Posts filed under Cooking

History of the Pressure Cooker before the Boston Marathon Bombing

The tragic new from Boston now suggests that the bombs exploded at the Marathon finish line were constructed using pressure cookers.

These two gerrymandered “kitchen” bombs sadly killed three innocent bystanders and seriously injured many, many more.

Yet for centuries the pressure cooker has served humanity far more beneficially. In fact, it was from the beginning conceived as a tool to help, not hurt, people.

Denis Papin, a French physicist and mathematician, invented the first pressure cooker in 1679.  It was called a “digester” because its purpose was to extract nutrition from bones and so to improve the diet of the poor.

His invention successfully raised the boiling point of water and at this higher temperature, both softened inexpensive bones and greatly shortened cooking quick time (fuel was expensive and in short supply). Yet its high price made this early model too expensive for the very people it was designed to aid.
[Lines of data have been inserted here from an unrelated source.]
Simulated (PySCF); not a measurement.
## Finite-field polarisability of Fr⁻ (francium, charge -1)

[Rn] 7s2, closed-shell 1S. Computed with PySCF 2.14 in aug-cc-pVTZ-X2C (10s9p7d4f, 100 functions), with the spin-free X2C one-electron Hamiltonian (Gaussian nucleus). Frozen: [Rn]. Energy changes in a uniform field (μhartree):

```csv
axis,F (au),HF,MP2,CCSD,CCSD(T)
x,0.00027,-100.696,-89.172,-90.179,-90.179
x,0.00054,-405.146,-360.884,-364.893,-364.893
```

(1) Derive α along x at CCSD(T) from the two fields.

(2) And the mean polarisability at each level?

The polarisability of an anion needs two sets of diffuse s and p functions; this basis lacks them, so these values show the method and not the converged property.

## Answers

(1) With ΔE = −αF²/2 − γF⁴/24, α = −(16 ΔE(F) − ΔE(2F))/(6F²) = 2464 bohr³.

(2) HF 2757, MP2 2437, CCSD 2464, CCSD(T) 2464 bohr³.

During the 18th and 19th centuries, the people most interested in the digester were military cooks, men who needed a way to produce quicker and more nutritious meals for the weary soldiers waiting nearby.

Just consider the problems posed by Napoleon’s ambitions. His armies ranging from Spain to Russia. Simply forging off the land, as ancient armies had done, was no longery sufficient. Something new was needed and needed fast.

Nicolas Appert, a Parisian candy maker, found an answer, i.e. food in cork-sealed glass jars boiled in hot water, and won 12,000 francs for his insight.  By 1810 the Englishman, Peter Durance, moved the process from fragile glass containers to hardier metal cans. In 1813 the first commercial canning factory opened in England.  

Enter America.  After the chaos of the Napoleonic era, many creative entrepreneurs immigrated to the United States including one Thomas Kensett. He quickly established in New York America’s first factory, canning oysters, meats, fruits and vegetables there.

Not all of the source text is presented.